Instance implementation for in a class nested data type

Question

I'd like to know how instance Show could be implemented for Gmap data type presented in following code snippet Type families article without usage of deriving Show.

class GMapKey k where
  data GMap k :: * -> *
  empty       :: GMap k v
  lookup      :: k -> GMap k v -> Maybe v
  insert      :: k -> v -> GMap k v -> GMap k v

instance GMapKey Int where
  data GMap Int v        = GMapInt (Data.IntMap.IntMap v)
  empty                  = GMapInt Data.IntMap.empty
  lookup k   (GMapInt m) = Data.IntMap.lookup k m
  insert k v (GMapInt m) = GMapInt (Data.IntMap.insert k v m)
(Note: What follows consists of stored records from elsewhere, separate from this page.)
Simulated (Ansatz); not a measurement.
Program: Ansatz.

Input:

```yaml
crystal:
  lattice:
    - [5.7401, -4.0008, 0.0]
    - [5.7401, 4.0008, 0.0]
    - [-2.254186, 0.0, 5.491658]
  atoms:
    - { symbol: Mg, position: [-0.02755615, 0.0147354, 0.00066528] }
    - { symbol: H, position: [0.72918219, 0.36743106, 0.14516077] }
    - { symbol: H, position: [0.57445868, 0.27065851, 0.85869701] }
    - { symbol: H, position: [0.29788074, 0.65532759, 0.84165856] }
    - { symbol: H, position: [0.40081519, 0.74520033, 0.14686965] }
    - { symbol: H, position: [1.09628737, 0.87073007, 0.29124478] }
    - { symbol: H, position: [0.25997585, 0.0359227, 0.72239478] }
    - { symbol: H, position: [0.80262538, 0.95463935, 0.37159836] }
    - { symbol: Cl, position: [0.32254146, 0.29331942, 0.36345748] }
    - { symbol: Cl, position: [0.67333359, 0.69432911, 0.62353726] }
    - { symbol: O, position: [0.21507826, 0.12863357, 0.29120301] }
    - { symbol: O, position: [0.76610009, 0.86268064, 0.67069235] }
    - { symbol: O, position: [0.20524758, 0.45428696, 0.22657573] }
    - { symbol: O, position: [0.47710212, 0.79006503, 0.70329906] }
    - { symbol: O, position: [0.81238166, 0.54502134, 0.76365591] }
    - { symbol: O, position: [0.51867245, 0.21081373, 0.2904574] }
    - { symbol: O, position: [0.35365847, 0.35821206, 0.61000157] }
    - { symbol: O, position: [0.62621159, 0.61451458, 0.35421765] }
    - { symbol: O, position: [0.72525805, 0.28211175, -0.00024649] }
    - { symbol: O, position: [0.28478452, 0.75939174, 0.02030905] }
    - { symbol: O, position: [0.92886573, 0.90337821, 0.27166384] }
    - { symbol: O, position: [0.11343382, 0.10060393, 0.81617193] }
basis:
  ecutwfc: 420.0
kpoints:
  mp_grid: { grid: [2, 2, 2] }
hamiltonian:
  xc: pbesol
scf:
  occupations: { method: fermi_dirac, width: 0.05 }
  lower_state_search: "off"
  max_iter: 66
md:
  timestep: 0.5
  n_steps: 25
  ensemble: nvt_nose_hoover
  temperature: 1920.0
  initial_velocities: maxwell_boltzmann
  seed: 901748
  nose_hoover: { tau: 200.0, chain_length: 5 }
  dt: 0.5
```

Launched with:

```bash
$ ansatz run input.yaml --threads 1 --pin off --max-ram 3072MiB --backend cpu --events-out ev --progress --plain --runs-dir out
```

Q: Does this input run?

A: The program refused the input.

For this initiating implementation:

instance Show (GMap k v) where                                                                                                                                      
  show (GMapInt _) = undefined

compiler throws:

* Couldn't match type `k' with `Int'
  `k' is a rigid type variable bound by
    the instance declaration
    at /home/x/src/GMapAssoc.hs:27:10
  Expected type: GMap k v
    Actual type: GMap Int v
* In the pattern: GMapInt _
  In an equation for `show': show (GMapInt _) = undefined
  In the instance declaration for `Show (GMap k v)'
* Relevant bindings include
    show :: GMap k v -> String

Aside from the main question, I'd like to understand why compiler does not complain in this case:

instance Show (GMap k v) where                                                                                                                                      
  show _ = undefined

Answer 1

You can't pattern match on a data constructor of a data family like GMap without already knowing it's key type -- i.e. it's not like a GADT, because it's open, so it would be impossible to cover all cases. So if you want to implement a generic show, you need to do it without accessing the representation directly. I have two alternatives for you:

Catch-all instance

After playing around a little, the simplest way I could come up with was to add a method to the class for use in the instance.

class GMapKey k where
  data GMap k :: * -> *
  empty       :: GMap k v
  lookup      :: k -> GMap k v -> Maybe v
  insert      :: k -> v -> GMap k v -> GMap k v
  showGMap    :: (Show v) => GMap k v -> String

Then you can make a single general catch-all instance.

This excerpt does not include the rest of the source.